“If you’re going to run hard, it’s going to hurt.”
When I started running intervals with Shawn, I’d get up the next morning and feel a real tightness in my chest. The first time this happened, I just thought my jogbra was getting too tight. After a second week, though, I realized that it was more likely my lungs learning to become more efficient and expanding a bit more when I’m running; being asthmatic, I’m probably more sensitive to what is going on with my lungs than most people are.
Two weeks ago, after our track workout and, last week again, after hill repeats, I felt that same tightness in my chest. It wasn’t painful at all – just uncomfortable. The next morning, it was still noticeable; by evening, it had subsided.

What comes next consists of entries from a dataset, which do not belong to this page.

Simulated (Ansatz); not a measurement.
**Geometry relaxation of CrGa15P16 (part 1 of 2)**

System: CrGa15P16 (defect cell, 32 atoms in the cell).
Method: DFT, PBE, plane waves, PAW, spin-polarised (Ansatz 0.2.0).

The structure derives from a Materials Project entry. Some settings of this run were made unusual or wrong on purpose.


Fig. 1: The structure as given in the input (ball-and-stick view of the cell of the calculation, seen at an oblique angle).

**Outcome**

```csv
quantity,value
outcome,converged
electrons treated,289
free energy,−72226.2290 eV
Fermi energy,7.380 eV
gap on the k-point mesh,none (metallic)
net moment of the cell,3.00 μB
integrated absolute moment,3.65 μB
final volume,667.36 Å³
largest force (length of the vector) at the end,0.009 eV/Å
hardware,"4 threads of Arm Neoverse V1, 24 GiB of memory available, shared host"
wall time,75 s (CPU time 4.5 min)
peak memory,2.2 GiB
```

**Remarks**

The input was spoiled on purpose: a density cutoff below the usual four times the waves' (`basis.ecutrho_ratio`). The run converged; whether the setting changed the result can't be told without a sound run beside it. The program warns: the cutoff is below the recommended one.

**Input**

Sadly, friends will tell me that they don’t like running because it hurts them. My reply is that they are just learning to use new muscles; eventually, it will stop and they’ll be ready to move to a different level. No matter what pace you run, no matter what physical activity you participate in, if you’re pushing yourself more than you are use to, it is going to hurt.
I believe that I’m moving to that next level in my own fitness – hence, the “hurting”. This past weekend, I went over my race times from 2010 and was thrilled by the improvement. I especially can’t wait to run the Acura 10 miler in July as I ran a 77 minute race on that flat course last year, compared to the 73 minute race I just ran on Boxing Day on a tougher, hillier course. I can see that I’m at a really good spot with running right now.
So, yes, sometimes I am hurting – just a little – in a masochistic, only a runner can understand, kind of way. But I’m pushing myself, I’m setting goals, and I’m having fun. Runners: we are definitely different.